The SHA is computed in the first line, from raw_bytes in memory. The storage key is derived from the SHA. The SHA goes into acquisitions.raw_sha256. The storage URI goes into acquisitions.raw_storage_uri. These three things — hash, key, URI — are computed atomically from the same bytes, before anything is written to the database. The result: every acquisition row is self-authenticating. Given the raw_storage_uri, you can fetch the bytes; given the bytes, you can recompute the SHA; if the recomputed SHA matches raw_sha256, you have verified that the stored content is the same content that was ingested. This is the verification chain that FRE 901(b)(9) is looking for.

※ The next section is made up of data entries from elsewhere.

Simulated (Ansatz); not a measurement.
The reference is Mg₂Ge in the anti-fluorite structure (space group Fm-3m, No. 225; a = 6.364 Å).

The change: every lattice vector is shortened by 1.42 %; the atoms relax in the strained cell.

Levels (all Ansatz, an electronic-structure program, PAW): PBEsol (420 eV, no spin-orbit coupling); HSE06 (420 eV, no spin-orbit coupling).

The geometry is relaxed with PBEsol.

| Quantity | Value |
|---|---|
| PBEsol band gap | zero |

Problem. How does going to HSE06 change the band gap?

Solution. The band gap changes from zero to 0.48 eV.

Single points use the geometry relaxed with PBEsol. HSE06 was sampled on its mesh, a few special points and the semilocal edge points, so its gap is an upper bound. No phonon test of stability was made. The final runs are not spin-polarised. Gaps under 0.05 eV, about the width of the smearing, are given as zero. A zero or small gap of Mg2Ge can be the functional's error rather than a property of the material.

Implementing the idempotency check

Here is the pattern a worker uses to implement the check:

# >>> ch15 start
import hashlib

def hash_file(path: str) -> str:
    """Return sha256:<hex> from a file path."""
    h = hashlib.sha256()
    with open(path, "rb") as f:
        for block in iter(lambda: f.read(65536), b""):
            h.update(block)
    return f"sha256:{h.hexdigest()}"

def check_or_insert_acquisition(
    path: str, source_id: str, method: str, legal_basis: str, db
) -> tuple[str, bool]:
    """Return (acquisition_id, created_now).
    If the raw_sha256 already exists for this source_id, skip and return existing."""
    raw = open(path, "rb").read()
    sha = hashlib.sha256(raw).hexdigest()
    with db.cursor() as cur:
        cur.execute(
            "SELECT id FROM acquisitions WHERE source_id=%s AND raw_sha256=%s LIMIT 1",
            (source_id, sha),
        )
        row = cur.fetchone()
        if row:
            db.execute(
                "SELECT audit(%s, 'acquisition', %s::uuid, %s::jsonb)",
                ("duplicate_detected", row["id"], json.dumps({"sha256": sha})),
            )
            return str(row["id"]), False
    uri, sha, size = litdb.put_content_addressed(raw, source_kind=method)
    acq_id = litdb.record_acquisition(
        source_id=source_id, method=method, legal_basis=legal_basis,
        raw_uri=uri, raw_sha256=sha, raw_byte_size=size,
    )
    return acq_id, True
# <<< ch15 end

The function returns a boolean alongside the acquisition ID. True means this is a new acquisition; downstream code should proceed to parse, chunk, and embed. False means this is a duplicate; downstream code should stop, having already logged the attempt. That log entry for the duplicate is not optional. The audit trail shows not just what was successfully ingested but every attempt — including attempts that were correctly identified as duplicates. If opposing counsel asks "when did the export first enter the system?", the answer is in the audit log. If they ask "was this export imported multiple times?", that is also in the audit log. Both answers come from the same append-only table. ## The custody log: what it records and why The audit_log in schema/10_core.sql is hash-chained. Each row's hash field is computed by the audit_log_hash_trigger() trigger:

NEW.hash := sha256_hex(
    coalesce(prev, '') || '|' ||
    NEW.occurred_at::text || '|' ||
    coalesce(NEW.actor_id::text, '') || '|' ||
    -- ... action, resource_type, resource_id, payload
);

The trigger reads the current tail hash before inserting, making each row a function of every row before it. You cannot alter an early row without invalidating every row that follows. This is the property that makes the audit log a custody log in the forensic sense: it records not just what happened but that the record of what happened has not been modified.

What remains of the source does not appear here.